This is another book that alot of people say has changed their lives.  Well, it didn’t change my life, but it greatly added to it.  It made me fall in love with Paulo Coelho’s words, recurring wisdom, and his fortitude as a man and as a writer.  To give you some concept of the adversity he faced: his parents sent him to a psychiatrist and ordered that he be given shock treatment when he was a young man.  All because he wanted to be a writer.  They thought he was crazy because he had a story to be told.

Anyhow, this book is definitely a gem.  The story of Santiago, an Andalusian (Spanish) sheep herder, reads like a very well thought-out grown-up fable.  The boy has a dream that he sells his sheep and travels to visit the Egyptian pyramids.  So what does he do?  Well, it’s not all that predictable.

His travels take him across Spain and into Africa, across the Arabian desert and eventually to the Egyptian pyramids.  Santiago runs into all sorts of characters along the way, including a gypsy, a crystal shop-keeper, and an alchemist.  He doesn’t know quite what he’s looking for or why he’s going to the pyramids, he just knows he has to get there.  The whole story is a search for self, a quest for his own Personal Legend, and we see him reach despair and enlightenment several times over.  He questions why he ever left the comfort of home if only to struggle incessantly.

I love this book because it shows (albeit minimalistically) the ups and downs that one goes through while traveling.  Sometimes you do want to give up, sometimes you want to say “to hell with it” and go back home where everything is cozy and comfortable.  The moral of the story: sometimes it’s not where you go, but what you learn along the way, that is the whole part of the journey.  You may go back to the same place you started, but you will not be the same person who started.

  1. Yann Martel’s Life of Pi.

Life of Pi is a tale of a young Indian boy his schoolmates call “Piss” who grows up in a  family-owned zoo.  I heard about this book being good years and years before I actually read it, and I was under the false impression that this was a book about math.  It is not.  I had never heard of Martel’s work before, but this guy can write.  He takes the simplest premise of a story- a Robinson Crusoe kind of situation, if you will- and brings vivid, colorful life to each detail.

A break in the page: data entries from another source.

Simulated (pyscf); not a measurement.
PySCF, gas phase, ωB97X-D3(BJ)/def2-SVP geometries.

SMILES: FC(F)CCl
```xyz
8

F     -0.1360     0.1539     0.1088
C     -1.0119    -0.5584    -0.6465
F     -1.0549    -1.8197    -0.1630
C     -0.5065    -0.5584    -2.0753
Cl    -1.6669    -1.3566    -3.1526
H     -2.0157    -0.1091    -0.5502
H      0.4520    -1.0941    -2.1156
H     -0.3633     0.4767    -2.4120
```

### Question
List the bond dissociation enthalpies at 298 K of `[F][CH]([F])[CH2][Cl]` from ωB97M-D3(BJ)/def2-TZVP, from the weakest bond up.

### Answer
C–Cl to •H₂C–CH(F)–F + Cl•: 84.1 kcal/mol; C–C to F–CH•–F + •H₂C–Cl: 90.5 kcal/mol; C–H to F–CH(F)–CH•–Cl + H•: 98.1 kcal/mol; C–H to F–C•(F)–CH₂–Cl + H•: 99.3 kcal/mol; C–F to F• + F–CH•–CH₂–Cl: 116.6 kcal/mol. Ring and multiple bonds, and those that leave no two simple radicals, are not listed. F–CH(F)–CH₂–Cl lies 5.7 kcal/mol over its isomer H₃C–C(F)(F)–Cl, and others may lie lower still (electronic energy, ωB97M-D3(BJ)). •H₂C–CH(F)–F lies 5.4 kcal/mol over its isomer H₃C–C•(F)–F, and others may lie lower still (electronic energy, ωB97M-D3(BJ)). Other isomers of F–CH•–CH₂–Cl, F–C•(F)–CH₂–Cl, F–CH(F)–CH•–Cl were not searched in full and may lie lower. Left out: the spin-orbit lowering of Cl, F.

To be sure, the majority of the novel takes place on the ocean.  I don’t want to ruin the story for anyone, but it’s sort of an anti-travel travel story in my opinion.  It makes you scared to go anywhere, especially by boat, because you don’t want to end up like Pi (the boy).  But that’s an important part of travel- realizing that shit can go wrong and mentally preparing yourself for the best and worst.  And shit definitely goes wrong here.  Think starvation, loneliness, crazy sunburn, and an orange, furry, 600 pound companion that wants to eat you.  And no possible way to get out of your situation.  It’s really amazing what Martel was able to do here with the storyline.  That’s all I’ll say.

  1. Tom Wolfe’s The Electric Kool-Aid Acid Test.

The first non-fiction novel of the bunch.  Oh, and it’s definitely the craziest.  I love me some crazies!  Tom Wolfe’s journalism is so entertaining, his adjectives so psychedelic, you won’t ever want to read fiction again after this one.  So I embellish.  But this tale of mad LSD-dropping “Merry Pranksters” going around in a magic bus led by Ken Kesey, touring the US and scaring the shit out of squares, tripping out, dancing, loving, and pushing their minds to the extreme is definitely one to remember.

If you’ve ever read Ken Kesey’s One Flew Over the Cuckoo’s Nest and loved it, then you should definitely check this one out, since it’s based on a part of Kesey’s life where he lived in Palo Alto (ironically, not even 25 miles away from my hometown- how I wish I could’ve been there!) and entertained a bunch of free-loading, music-loving hippies while his wife took care of the house and raised their kids.  Throw in government conspiracies, Hunter S. Thompson, day-glo nightlife, a speed-crutched Neal Cassidy, Hell’s Angels, and mental meltdowns, and you have the ultimate American Dream.

  1. Jon Krakauer’s Into the Wild.

This is the first book on the list that I saw first as as a movie.  Whatever, I love movies, even if they’re never as good as the book.  This story is fabulous in both forms- it’s about a young twenty-something named Chris McCandless who graduates from college, and instead of following his upper-middle class parents’ wishes to continue on with law school, he burns all of his money and takes off into middle America in his yellow datsun.  He changes his name, roams around, takes jobs at McDonald’s and factories, meeting people all over the place but never letting the temporality of human relationships hold him back from finding the divine.

I loved this book so much, not only because of its wonderful imagery of the US and Alaska- where Chris eventually ends up foraging and hunting on his own, taking shelter from the harsh elements in an old abandoned school bus- but because a younger me identified so greatly with Chris.  He was extremely idealistic, romantic, and didn’t want to fret about frivolous details in life, like what would happen if he ran out of money, if he got lost, or if his car broke down.  He was obsessed with Jack London (kind of like I’ve been with Jack Kerouac), and mainly went to Alaska because of how London described it in his books.  Anyhow, I simply get why McCandless took off on the road, why he approached life in present-day terms, leaving society behind to discover himself.  The fact that he died alone at age 24 is deeply disturbing and reminds me that I have to be more practical in my life pursuits.  However, he died after discovering his personal meaning of life, and having truly lived how he wanted.  That’s more than alot of eighty year-olds can say.

Have you read these five books and, if so, what was your take on them?  What are your favorite travel books and why?  I’d love to hear recommendations.